Within minutes I was relaxed and feeling safe and in control.  The other programs had nodded off in boredom – when they aren’t the centre of my attention they drift away into the background.

Does this program make you happy?

It made sense to me that if I’m going to be self-employed and choose to manage a business with its ups and downs, that creating helpful programs to deal with challenging situations is better than using the old ones that make me anxious and fretful.

So my task this month has been to identify the programs I have written.  What are the stories I tell myself over and over – the self-talk that sits in the background of my mind and pops up every anxious moment.  What are the beliefs I have about myself and my ability to handle things?  (Here are two I’m very familiar with: ‘I’m drowning..’ when I get overwhelmed, and ‘It’s a losing battle…’ when I think about all the things I should do but can’t find time for).

My next challenge is to learn how to write better programs.  It has only recently occurred to me that if I can write programs with such worrisome and fearful code, couldn’t I also write a program with happy, loving and supportive code?  I’m not sure I really know how to do this yet, but I’ll be putting any of my lessons learned around this in the Practices page.

Even if I choose to keep a fearful program, at least I would have the helpful programs on the shelf ready to upload if I wanted to swap them.   And our brain tends to trust any program that we write for ourselves more than those that are given to us by someone else.

How to move forward

It seems like a useful thing to identify our programs, so I’ve developed a step by step process for you in my Practices Page.   If you want to do it the way I have, then it just takes a half hour of your time to get the idea.

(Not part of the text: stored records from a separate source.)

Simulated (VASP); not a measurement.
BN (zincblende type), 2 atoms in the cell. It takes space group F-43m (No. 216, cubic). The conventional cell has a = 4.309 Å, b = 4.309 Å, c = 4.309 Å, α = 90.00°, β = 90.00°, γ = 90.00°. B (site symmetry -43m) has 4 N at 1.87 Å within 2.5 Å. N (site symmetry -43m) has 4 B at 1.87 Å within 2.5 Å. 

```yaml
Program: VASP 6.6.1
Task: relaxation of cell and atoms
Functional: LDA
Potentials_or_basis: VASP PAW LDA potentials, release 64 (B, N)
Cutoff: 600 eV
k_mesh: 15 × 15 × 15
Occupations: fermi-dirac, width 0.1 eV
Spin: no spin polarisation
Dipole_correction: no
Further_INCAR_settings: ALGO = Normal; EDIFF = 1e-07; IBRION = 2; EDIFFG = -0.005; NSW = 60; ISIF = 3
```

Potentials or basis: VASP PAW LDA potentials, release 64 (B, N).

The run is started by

Exploring, launching or expanding a business will test you in many ways.  The belief programs you hold about yourself will rise to the fore and at some point, you will wonder if you are cut out for business.  As the programmer of your thinking, what programs have you written that drop into your mind and trigger fear and low confidence?

The great news is that as the programmer, you can rewrite a program at any time!  Wouldn’t you rather write a program of self-confidence than keep the one of self-doubt?  Give it a try and see how a change of program can change your experiences.